Characterize the center of a group ring

Let \mathcal{K} = \{k_1, \ldots, k_m \} be a conjugacy class in the finite group G. Let R be a ring with 1.

  1. Prove that the element K = \sum_{i=1}^m k_i is in the center of the group ring R[G]. [Hint: Check that g^{-1}Kg = K for all g \in G.]
  2. Let \mathcal{K}_1, \ldots, \mathcal{K}_n be the conjugacy classes of G, and for each i, let K_i be the sum of the elements in \mathcal{K}_i (as described in part 1). Prove that an element \alpha \in R[G] is in the center if and only if \alpha = \sum_{i=1}^n a_iK_i for some elements a_i \in Z(R).

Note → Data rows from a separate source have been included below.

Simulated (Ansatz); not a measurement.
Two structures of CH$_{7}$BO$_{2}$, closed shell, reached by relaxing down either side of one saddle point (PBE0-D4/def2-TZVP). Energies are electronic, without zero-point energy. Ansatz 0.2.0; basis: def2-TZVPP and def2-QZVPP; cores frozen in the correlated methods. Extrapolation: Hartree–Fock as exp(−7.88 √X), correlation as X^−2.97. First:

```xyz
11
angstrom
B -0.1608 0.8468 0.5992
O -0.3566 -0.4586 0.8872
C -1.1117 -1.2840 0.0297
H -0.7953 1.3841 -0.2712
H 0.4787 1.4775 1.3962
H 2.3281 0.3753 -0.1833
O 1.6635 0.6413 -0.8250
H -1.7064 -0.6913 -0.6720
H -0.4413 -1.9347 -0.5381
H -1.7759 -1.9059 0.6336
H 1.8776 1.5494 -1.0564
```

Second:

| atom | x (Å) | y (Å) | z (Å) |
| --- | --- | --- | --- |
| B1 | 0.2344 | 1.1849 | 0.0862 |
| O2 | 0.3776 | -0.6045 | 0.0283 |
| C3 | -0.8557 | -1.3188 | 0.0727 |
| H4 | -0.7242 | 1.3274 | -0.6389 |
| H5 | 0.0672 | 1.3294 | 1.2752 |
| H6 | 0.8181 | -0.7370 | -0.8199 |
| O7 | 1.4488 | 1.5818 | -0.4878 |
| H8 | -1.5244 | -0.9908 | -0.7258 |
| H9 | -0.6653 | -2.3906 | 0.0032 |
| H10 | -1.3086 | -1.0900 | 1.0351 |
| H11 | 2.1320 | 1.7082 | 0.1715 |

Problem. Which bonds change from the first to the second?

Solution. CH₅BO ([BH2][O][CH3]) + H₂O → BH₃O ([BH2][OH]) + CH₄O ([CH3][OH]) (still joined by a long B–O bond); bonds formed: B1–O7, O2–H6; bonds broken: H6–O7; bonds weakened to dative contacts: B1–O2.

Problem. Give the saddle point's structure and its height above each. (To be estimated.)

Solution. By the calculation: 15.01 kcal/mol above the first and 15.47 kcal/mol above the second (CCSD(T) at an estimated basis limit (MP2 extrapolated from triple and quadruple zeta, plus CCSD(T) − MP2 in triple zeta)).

  1. Let g \in G. Note that conjugation by g permutes the elements of \mathcal{K}, so that (as an element of R[G]) we have g^{-1}Kg = g^{-1} \left( \sum_{i=1}^m k_i \right) g = \sum_{i=1}^m g^{-1}k_ig = \sum_{i=1}^m k_i = K. Thus gK = Kg for all g \in G. Then for all M = \sum_{i=1}^t r_i g_i \in R[G], we see the following.
    KM  =  \left( \displaystyle\sum_{i=1}^m k_i \right) \left( \displaystyle\sum_{j=1}^t r_j g_j \right)
     =  \displaystyle\sum_{i=1}^m \displaystyle\sum_{j=1}^t r_j k_i g_j
     =  \displaystyle\sum_{j=1}^t \displaystyle\sum_{i=1}^m r_j k_i g_j
     =  \displaystyle\sum_{j=1}^t r_j \left( \displaystyle\sum_{i=1}^m k_i \right) g_j
     =  \displaystyle\sum_{j=1}^t r_j K g_j
     =  \displaystyle\sum_{j=1}^t r_j g_j K
     =  \left( \displaystyle\sum_{j=1}^t r_j g_j \right) K
     =  MK

    Thus K \in Z(R[G]).

  2. First we show that N = \sum_{i=1}^n a_i K_i \in Z(R[G]). Let M = \sum_{j=1}^t r_j g_j \in R[G]. Then we have the following.
    NM  =  \left( \displaystyle\sum_{i=1}^n a_i K_i \right) M
     =  \displaystyle\sum_{i=1}^n a_i K_i M
     =  \displaystyle\sum_{i=1}^n a_i M K_i
     =  \displaystyle\sum_{i=1}^n a_i \left( \displaystyle\sum_{j=1}^t r_j g_j \right) K_i
     =  \displaystyle\sum_{i=1}^n \left( \displaystyle\sum_{j=1}^t a_i r_j g_j \right) K_i
     =  \displaystyle\sum_{i=1}^n \left( \displaystyle\sum_{j=1}^t r_j a_i g_j \right) K_i
     =  \displaystyle\sum_{i=1}^n \left( \displaystyle\sum_{j=1}^t r_j g_j \right) a_i K_i
     =  \left(\displaystyle\sum_{j=1}^t r_j g_j \right) \left( \displaystyle\sum_{i=1}^n a_i K_i \right)
     =  MN

    Thus N \in Z(R[G]).

    Now let M = \sum_{i=1}^t r_i g_i \in Z(R[G]). First, let s \in R be arbitrary. By examining each coefficient of Ms = sM, we see that r_i \in Z(R) for all i. Now recall that G acts transitively (by conjugation) on each of its conjugacy classes. If K is a conjugacy class of G and g_1,g_2 \in K, then we have h^{-1}g_1h = g_2 for some h \in G. The coefficient of g_2 in M = g^{-1}Mg is r_2 on one hand and r_1 on the other, so that in fact r_1 = r_2. In fact the coefficient of each g_i \in K is r_1, and we have M = \sum_{i=1}^m r_i K_i.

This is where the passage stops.